The Mystical Rose, with its explicit nudity and surrealist transformations of male and female genitalia, has been described as a document of ‘sexual liberation’, addressing a similar audience to Serbian director Dušan Makavejev’s W.R.: Mysteries of the Organism (1971). For Lee himself , there “was a lot of conflict about sexual matters at the time. I’d inherited the moral code of my Catholic background and I was living in contradiction to them. There was a lot of guilt and confusion and the film was an attempt to exorcise that guilt” (Lee, 1987 p. 27). For Jake Wilson “The desire pent up by Catholicism breaks free in a barely controlled stream of images, as if the very principle of metaphor had been uncovered for the first time and seized upon as a key that might unlock the world” (Wilson, 2004). Though almost invisible now within Australian film history, and unknown internationally, screening for a two-week season at the short-lived Melbourne Filmmaker’s Co-op Cinema in Lygon Street Carlton, its notoriety briefly gained it a cult following locally.

Lee’s next film, Turnaround (1983), made nearly a decade later, marked his reconciliation with Christianity and, although more subdued, its animation sequences made a similar use of metaphor. A remarkable time-lapse sequence has Lee sitting in a lotus position in front of Uluru for hours. Lee commented in 1977 on The Mystical Rose that “I was heavily concerned with my Catholic background. At first as an attempt to destroy it, or throw it off, because I felt it was inhibiting me a lot. So I began by making anti-images to their images” (Lee, 1977 p.16). In 1987 he described this project more dismissively as a “rebellious adolescent film I made in my early 20s” (Lee, 1987 p.27). Whilst Lee’s ignored practice has remained personal and artisanal, the co-op movement in which he participated re-launched an Australian film industry, wherein the innovative cinemas of Paul Cox, Phil Noyce, Peter Weir and others were shaped and gained international prominence. Nevertheless, Lee’s films, including The Mystical Rose remain available for loan from the National Film and Sound Archive in Canberra.

Background

Michael Lee was born in Townsville, Queensland, on October 15, 1949. He came south to Melbourne from Brisbane in 1968 to study at the newly established Swinburne Film School. He had obtained Special Consideration through the intervention of Erwin Rado, The founding director of the prestigious Melbourne International Film Festival, based on a relationship with the artist Milos Zika, whom Lee’s father helped set up in his stained-glass business in the early 1950s in Melbourne, when the Lee family had lived there. Founded in 1966, Swinburne was at the time the only film-making school in Australia. Lee did not graduate but attended for 18 months, under then-teacher Nigel Buesst. According to Lee, in these fledgling years students did not get full access to editing facilities until their third and final year.

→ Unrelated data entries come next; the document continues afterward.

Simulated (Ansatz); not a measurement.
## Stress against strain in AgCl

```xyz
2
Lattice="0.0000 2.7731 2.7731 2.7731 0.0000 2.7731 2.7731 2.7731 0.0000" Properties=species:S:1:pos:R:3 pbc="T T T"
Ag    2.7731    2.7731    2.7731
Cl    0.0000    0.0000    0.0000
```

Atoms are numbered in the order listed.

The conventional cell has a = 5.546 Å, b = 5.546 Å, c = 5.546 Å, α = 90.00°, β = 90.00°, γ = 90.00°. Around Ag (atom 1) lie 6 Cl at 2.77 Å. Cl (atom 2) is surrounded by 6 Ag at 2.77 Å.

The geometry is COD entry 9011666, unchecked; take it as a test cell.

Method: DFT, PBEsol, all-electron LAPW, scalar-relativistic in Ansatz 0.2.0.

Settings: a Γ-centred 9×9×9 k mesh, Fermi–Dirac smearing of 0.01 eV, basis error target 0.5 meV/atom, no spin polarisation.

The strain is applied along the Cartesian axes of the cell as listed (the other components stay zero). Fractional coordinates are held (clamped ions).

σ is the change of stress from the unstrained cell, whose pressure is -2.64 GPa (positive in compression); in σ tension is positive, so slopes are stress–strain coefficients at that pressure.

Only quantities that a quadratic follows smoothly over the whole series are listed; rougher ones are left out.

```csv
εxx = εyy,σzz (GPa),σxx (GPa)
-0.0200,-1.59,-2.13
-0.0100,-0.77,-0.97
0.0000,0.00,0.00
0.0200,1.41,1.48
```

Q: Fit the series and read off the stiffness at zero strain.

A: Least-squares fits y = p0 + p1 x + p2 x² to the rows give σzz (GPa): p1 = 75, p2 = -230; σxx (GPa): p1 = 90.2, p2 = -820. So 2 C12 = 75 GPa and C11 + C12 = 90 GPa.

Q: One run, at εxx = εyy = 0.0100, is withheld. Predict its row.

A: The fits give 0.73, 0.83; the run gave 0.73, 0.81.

As with most youth during this period Lee was initiated into a ‘bohemian’ life-style of marijuana use, and was also introduced to LSD. Marijuana, however, was the counter-culture’s lubricant of choice. Lee became involved in the growing avant-garde or experimental film scene in Melbourne that gravitated around The Melbourne Filmmakers Co-operative, Pinecotheca Art Gallery and Cantrills Filmnotes initially and later Fringe Network and the Melbourne Super 8 Film Group (MS8FG) and also the Modern Image Makers Association (MIMA), which later morphed into Experimenta. Lee was a member of the founding board of the Melbourne Filmmakers Co-operative (MFMC) which he remembers as including John Mathews, Nigel Buesst and Peter Tammer. This grouping emerged out of the Melbourne Arts Alliance and also included Pat Longmore (1931-1992) who chaired the MFMC from 1972 to 1976. In the 1990s Lee also served on the board of MIMA.

Lee had gravitated towards leftist politics through his misgivings about Australia’s Vietnam War participation. During his Secondary education in Brisbane, he remembers wagging school to attend an anti-war demonstration, resulting in him and others being brought to the School Office to explain their actions to the School Principal. In 1968 he went to Melbourne to study film with his father’s blessings (Lee, 2014).

Lee’s core views were formed not only through his Catholic upbringing but influenced by a youthful immersion in beat literature. At 16 he had read William Burroughs, Jack Kerouac and James Joyce. Years 11 and 12 also involved studying art at night school, nurturing those drawing skills that Lee later incorporated into his animation practice. In 1969, after his name had come up in the national draft for war service in Vietnam, Lee pleaded “Conscientious Objection” and won the court case. He had expressed his resolve to serve his three year conscripted service period in jail. (Lee, 2014 and 2016).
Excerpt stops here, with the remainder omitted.